>'Upcycling', 2019's top word
The Cambridge Dictionary has named "upcycling", the making of new items out of old or used things, as its Word of the Year 2019.
The number of times upcycling has been looked up on the Cambridge Dictionary website has risen 181% since December 2011, when it was first added to the online dictionary, and searches have doubled in the last year alone.
"We think it's the positive idea behind upcycling that appeals more than the word itself," said Wendalyn Nichols, publishing manager of the Cambridge Dictionary. "Stopping the progression of climate change, let alone reversing it, can seem impossible at times. Upcycling is a concrete action a single human being can take to make a difference.
>Prince's rebuttal a PR crash
Prince Andrew's attempt to explain away his friendship with pedophile financier Jeffrey Epstein in a high-profile TV interview degenerated into a public relations catastrophe.
During an interview with BBC Newsnight's Emily Maitlis on Saturday night, the prince insisted he had not had sex with any women trafficked by Epstein.
But he confirmed that he had flown on Epstein's now notorious jet, nicknamed the Lolita Express, and stayed on his private island and at his home in Palm Beach, as well as at his New York mansion.
A photograph of the prince with his arm around the waist of a 17-year-old victim has been widely circulated, but the prince repeatedly said in his interview he had "no recollection of that photograph ever being taken".
His rambling and contradictory explanations sparked near-universal condemnation from viewers.

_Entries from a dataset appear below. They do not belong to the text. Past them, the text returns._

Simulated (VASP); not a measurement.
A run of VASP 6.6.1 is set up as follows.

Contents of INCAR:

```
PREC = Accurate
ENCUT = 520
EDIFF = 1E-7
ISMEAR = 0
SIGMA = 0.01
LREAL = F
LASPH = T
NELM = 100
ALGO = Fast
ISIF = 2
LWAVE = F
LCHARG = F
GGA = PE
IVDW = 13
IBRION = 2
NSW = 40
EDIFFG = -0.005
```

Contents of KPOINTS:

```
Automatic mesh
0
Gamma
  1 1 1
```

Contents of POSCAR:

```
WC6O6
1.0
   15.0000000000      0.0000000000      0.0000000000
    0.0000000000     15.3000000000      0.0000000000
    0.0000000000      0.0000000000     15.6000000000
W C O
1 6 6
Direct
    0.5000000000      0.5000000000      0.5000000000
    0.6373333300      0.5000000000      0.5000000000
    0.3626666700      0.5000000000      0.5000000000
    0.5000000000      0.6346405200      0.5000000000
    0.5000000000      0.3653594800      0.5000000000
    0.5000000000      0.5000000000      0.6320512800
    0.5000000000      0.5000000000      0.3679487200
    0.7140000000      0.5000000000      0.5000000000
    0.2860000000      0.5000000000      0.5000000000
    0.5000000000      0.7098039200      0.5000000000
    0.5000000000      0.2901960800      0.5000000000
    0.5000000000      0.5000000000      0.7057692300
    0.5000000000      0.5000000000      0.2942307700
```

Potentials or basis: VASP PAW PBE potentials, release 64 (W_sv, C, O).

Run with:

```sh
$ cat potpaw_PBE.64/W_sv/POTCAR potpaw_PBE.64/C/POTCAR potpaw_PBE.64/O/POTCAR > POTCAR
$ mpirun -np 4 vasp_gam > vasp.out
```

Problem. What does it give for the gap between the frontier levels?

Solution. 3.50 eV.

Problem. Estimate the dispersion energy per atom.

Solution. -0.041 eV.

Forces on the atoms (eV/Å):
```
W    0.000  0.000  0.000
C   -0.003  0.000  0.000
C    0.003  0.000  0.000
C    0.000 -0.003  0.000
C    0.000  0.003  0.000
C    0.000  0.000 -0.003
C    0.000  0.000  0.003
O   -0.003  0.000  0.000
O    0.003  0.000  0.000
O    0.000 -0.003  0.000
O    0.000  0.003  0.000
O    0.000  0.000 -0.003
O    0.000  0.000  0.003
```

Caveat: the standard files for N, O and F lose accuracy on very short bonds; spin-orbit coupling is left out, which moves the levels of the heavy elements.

>China top in supercomputers
China boasts 228 supercomputers, the most in the world, and has extended its lead in numbers, while shrinking the gap in aggregate performance with the US, Top500.org said in its latest top 500 list released on Monday.
The number of installations in China has remained number one for the fifth time in a row, up from 219 six months ago.
Meanwhile, the share of US-based systems remains near its all-time low at 117.
However, as per the top 500 list, the systems in the US are on average significantly larger, which translated to a 37.8% share of the list's aggregate performance.
China is behind with a 31.9% performance share.
>Global debt hits new record
Global debt has hit a high of more than $250 trillion, and is ballooning toward a new record of $255 trillion by year's end - equivalent to over $32,500 for every person on the planet, according to a report by the Institute of International Finance.
The debt, which is more than three times the size of the world's annual economic output, grew by $7.5 trillion in the first half of the year and showed no sign of slowing.
As reported, government debt underwent the biggest rise in the first half of 2019 with a 1.5% increase. Non-financial companies followed, advancing 1%.
According to the institute, the rise in debt levels came as a result of a deepening in global bond markets, which have increased from $87 trillion in 2009 to over $115 trillion in mid-2019.